Stevenage teenager with cerebral palsy and her carer to fight back against Facebook abuse

PUBLISHED: 16:23 16 November 2018 | UPDATED: 12:25 19 November 2018

Ellie Matraves (left) with her carer Terri Holland. Picture: Terri Holland

Ellie Matraves (left) with her carer Terri Holland. Picture: Terri Holland


The carer of a 16-year-old girl from Stevenage who has cerebral palsy is fighting back after a torrent of online abuse.

Terri Holland, also from Stevenage, has been caring for Ellie Matraves for the past six years.

She posted a video on the social media site TikTok last week of them lip syncing together, but they were met with hundreds of abusive comments.

“A few years ago we joined an app called TikTok, making funny lip syncing videos,” said Terri.

“Recently some of our videos have got over 60,000 views.

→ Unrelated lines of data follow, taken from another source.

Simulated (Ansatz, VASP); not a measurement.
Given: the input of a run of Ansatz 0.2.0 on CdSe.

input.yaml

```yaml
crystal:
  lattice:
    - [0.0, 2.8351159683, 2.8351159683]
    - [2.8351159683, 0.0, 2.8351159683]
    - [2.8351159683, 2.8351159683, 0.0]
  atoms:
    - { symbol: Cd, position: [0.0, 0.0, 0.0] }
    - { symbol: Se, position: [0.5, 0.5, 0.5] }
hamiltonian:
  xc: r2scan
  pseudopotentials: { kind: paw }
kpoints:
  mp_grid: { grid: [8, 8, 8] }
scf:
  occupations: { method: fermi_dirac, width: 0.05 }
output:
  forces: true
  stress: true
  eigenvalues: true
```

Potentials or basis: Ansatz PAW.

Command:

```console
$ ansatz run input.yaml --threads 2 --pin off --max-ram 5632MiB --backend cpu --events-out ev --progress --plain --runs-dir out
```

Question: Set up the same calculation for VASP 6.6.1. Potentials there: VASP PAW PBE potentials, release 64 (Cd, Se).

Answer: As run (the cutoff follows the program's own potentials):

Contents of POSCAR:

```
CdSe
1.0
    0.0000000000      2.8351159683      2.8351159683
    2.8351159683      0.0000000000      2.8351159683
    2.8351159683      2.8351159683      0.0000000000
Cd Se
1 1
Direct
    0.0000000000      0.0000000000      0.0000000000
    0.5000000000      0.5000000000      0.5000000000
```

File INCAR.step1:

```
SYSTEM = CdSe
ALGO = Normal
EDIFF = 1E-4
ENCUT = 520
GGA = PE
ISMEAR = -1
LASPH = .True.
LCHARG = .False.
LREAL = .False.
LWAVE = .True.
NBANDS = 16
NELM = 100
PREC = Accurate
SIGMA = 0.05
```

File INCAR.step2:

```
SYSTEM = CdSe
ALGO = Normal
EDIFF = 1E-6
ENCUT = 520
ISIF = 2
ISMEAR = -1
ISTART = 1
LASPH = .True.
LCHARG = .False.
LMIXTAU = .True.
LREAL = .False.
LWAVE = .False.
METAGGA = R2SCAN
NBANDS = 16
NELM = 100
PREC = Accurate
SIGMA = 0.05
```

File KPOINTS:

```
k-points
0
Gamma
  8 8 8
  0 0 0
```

“Obviously I didn’t go into this being naive, I knew if our videos started getting noticed we would have some horrible comments about Ellie, that’s just the world we live in.

“I was prepared for that and so was Ellie.

“But this week one of our videos reached nearly 200,000 views.

“The amount of nasty, hurtful and disgusting things that people posted on the video has absolutely left me speechless and raging with anger.

“I’m not talking a few nasty comments, I’m talking more than 500.”

Ellie has had four major brain surgeries in her fight against cerebral palsy which effects her movement, muscle tone and speech.

Despite the abuse, she and Terri will continue to post videos.

Terri continued: “Ellie has said she is not going to let them ruin this for her, and to me that shows so much strength.

“I’m not sure I would be able to do it knowing all the things people were saying, so I’m going to carry on helping her live her life to the full.”

According to Home Office figures, 7,226 hate crimes against people with disabilities were reported to police in 2017/18.

That figure has risen more than 275 per cent from 1,911 in 2011/12.

Terri believes that people need to be educated about disabilities in order to stop this alarming trend.

She said: “You hear about hate crimes that involve racism, homophobia, religion, sexism and so on, but how often do you hear about disability hate crimes on the news?

“I think it’s all about educating young people.

“Those who haven’t come across people with disabilities do not know how to react.”